SAVAGE, Md. — The equivalent of about 30 Olympic-sized swimming pools full of sewage spewed into a Chesapeake Bay tributary from a water treatment plant here as superstorm Sandy swept past the Washington area Monday night.
While Howard County officials have blamed electrical outages, and ordered an audit to find out what went wrong, government records show it wasn’t the first time that a power failure at the county-run plant set off a sewage spill.
On the afternoon of June 4, 2008, as thunderstorms rolled through the region, the Little Patuxent Water Reclamation Plant lost power, sending about 400,000 gallons of waste into the river, records show.
What’s more, accounts of that spill are almost identical to the chain of events that apparently led to the much bigger discharge this week of an estimated 19.5 million gallons of sewage from the plant, which is located in an industrial park.

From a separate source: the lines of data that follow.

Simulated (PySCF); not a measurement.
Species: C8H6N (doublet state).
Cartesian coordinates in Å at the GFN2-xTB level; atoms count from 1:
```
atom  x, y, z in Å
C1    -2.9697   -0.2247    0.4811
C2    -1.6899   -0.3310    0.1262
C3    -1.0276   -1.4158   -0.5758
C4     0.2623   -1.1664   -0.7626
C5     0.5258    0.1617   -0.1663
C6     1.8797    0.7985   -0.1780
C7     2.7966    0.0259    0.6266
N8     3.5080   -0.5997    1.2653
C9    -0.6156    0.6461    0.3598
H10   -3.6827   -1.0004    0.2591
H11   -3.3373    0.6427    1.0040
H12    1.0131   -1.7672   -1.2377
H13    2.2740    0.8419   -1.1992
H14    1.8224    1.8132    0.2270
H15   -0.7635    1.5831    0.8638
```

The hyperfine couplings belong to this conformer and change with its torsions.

County Executive Ken Ulman considers this week’s power failure “unacceptable,” county spokesman Kevin Enright wrote in an email to The Washington Times.
“Clearly there’s an expense side to it, but when it’s a piece of infrastructure that’s this critical, we’ve got to look very seriously at upgrading the power capabilities there,” he wrote.
But some want to know why the latest incident occurred at all if it had happened once before.
“For the county to have experienced this before and apparently not acted is irresponsible,” said Claudia Friedetzky, conservation representative for the Maryland chapter of the Sierra Club.
After the 2008 spill, Mr. Enright said county officials installed a large generator to increase response time at the plant from about 15 minutes to an hour, essentially buying more time until power crews could restore electricity.
“The reasoning for this was that this hour would allow [Baltimore Gas and Electric] and county utilities staff time to resolve the typical electrical outage we have seen,” Mr. Enright wrote.
Instead, the plant lost power at 11 p.m. Monday, as the superstorm downed trees and power lines across the region, saving its most destructive power for the New Jersey coastline. Utility crews arrived at 7 the next morning, restoring some power within a few hours. And the plant later returned to normal operations.
Mr. Enright wrote that the county has hired an engineering firm to evaluate power sources at the plant “to make sure this doesn’t happen again.”
The Environmental Protection Agency declined to comment on the spill, referring questions to Maryland environmental regulators.
State and county officials have said there was no public health hazard and drinking water sources were not affected. They also said that while raw sewage spilled into the river, most of the overflow consisted of stormwater.
Still, the spill appears by far the largest accident at the plant in recent years. A state database shows at least eight reported overflows from the plant since 2005, not including this week’s incident. Most of incidents were small spills of a few thousand gallons each, but even the larger discharges did not approach 1 million gallons.
The county’s assurances didn’t comfort Rick Aley, a commercial fisherman who crabs and fishes in the Patuxent River much further downstream.
“I think it stinks,” said Mr. Aley, who lives in St. Mary’s County but works along the Patuxent River, which is fed by the Little Patuxent River.
“The sewage is going to sink to the sediment and go into the mud,” he said.
State officials insist the shellfish beds are too far away to be affected and that if fishermen have any concerns, they should always wash their hands. In addition, much closer to the plant, local health officials ordered parts of the river closed this week and warned people not to have direct contact with the river water.
Jay Apperson, a spokesman for the Maryland Department of the Environment, said state inspectors were sent out into the river to test the upstream and downstream waters around the plant.
While he said it’s not unusual for water treatment plants to experience overflows during a big storm, he noted that Howard County was working to make improvements under the terms of a consent decree it entered into with Maryland in 2010.